8. 8. Plaid Cymru Debate: Brexit and the National Assembly for Wales

Part of the debate – in the Senedd at 4:51 pm on 21 June 2017.

Alert me about debates like this

Photo of Adam Price Adam Price Plaid Cymru 4:51, 21 June 2017

I don’t want to detain people on this point, because I think Steffan Lewis set it out very admirably. I almost feel as if I am in an ‘Alice in Wonderland’ moment here, you know, when I hear mature politicians actually refusing to accept the term that everyone else in the world uses, including European Union officials and including the Institute for Fiscal Studies. Actually, Full Fact, which did a laudable service during the election campaign, catching politicians out when they’re economical with the old actualité—they even said, ‘Yes, single market membership does exist. It is this—’. The single market is a binary—you’re either in it or you’re outside of it, and that is the issue. You can choose your own language, if you like. There, we were charitable, in Plaid Cymru, in coming up with this term that nobody else uses, by the way—’participation in the single market’—but what you can’t say is that single market membership doesn’t exist, because the entire rest of the world calls it that.
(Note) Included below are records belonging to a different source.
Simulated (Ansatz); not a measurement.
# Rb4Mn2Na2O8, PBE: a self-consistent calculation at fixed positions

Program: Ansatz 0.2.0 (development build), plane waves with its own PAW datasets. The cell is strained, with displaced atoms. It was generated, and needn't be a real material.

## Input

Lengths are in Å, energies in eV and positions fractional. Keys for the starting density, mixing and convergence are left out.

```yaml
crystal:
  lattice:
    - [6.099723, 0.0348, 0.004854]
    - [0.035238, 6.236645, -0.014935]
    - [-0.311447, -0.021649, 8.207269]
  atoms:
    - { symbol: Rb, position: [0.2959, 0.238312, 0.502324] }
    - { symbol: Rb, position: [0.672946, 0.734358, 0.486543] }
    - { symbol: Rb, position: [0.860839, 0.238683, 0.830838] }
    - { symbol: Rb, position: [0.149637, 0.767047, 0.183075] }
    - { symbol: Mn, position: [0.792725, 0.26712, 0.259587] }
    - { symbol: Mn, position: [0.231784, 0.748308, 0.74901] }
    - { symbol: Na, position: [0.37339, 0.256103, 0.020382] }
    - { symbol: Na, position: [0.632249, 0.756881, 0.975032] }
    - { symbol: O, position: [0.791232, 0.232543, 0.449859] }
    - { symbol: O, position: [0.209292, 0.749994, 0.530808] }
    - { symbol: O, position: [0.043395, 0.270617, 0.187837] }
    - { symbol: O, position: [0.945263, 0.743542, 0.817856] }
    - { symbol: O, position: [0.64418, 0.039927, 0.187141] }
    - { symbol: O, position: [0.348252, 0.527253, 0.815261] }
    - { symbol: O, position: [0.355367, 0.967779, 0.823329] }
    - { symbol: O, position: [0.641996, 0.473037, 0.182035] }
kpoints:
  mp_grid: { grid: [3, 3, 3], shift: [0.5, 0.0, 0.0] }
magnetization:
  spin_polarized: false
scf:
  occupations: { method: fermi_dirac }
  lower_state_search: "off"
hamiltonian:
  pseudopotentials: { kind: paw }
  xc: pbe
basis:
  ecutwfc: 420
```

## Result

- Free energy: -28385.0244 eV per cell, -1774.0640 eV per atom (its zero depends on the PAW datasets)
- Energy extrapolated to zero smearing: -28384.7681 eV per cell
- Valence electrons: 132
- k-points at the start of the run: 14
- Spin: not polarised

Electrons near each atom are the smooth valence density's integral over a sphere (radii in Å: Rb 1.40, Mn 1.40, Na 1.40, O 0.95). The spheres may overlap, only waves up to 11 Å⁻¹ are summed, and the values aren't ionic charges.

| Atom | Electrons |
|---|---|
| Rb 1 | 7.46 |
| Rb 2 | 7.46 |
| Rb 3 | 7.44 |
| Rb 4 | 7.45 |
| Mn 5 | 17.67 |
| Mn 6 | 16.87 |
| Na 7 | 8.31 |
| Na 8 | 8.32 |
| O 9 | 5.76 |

Let’s get back to the core—[Interruption.] Even Stephen Kinnock uses ‘single market membership’—you want to have a word with him. Let’s get back to the core point of the third paragraph of this motion, which is the voice of Wales. If there are going to be trade deals, who’s going to be listening to us? Of course, we have to contrast our situation with the situation that the Walloon Parliament was in—a member of the comprehensive economic trade agreement between Canada and the European Union. Of course, they were holding it up because of some concerns that they had back in February. What people may not realise is, actually, the same process has been followed in Canada, and it’s only in the last week that CETA has been ratified in Canada, because it had to go to every single province and territory, and Quebec was the last province to support it.

The same principle applies in Australia—the Singapore-Australia free trade agreement, for example, and the provision of mutual recognition of goods between Australia and New Zealand. All of the territories—the states and territories—of Australia had to agree to those agreements, and that’s despite the fact that section 92 of the constitution of Australia refers to ‘trade, commerce and intercourse’ between the states being ‘absolutely free’.

They recognise the importance, in a federal situation, of actually recognising the interests of those devolved state territories, and yet what we get from the UK Government at the moment is the promise of the return of the board of trade and Her Majesty’s trade commissioners—it’s back to the eighteenth century. I was almost wondering whether they’re going to bring back the East India Company as well.

I’m all for the politics of the united front, and this is a front where we have to join forces, because we cannot allow a situation where our legitimate and distinct economic interests are ignored by the centre.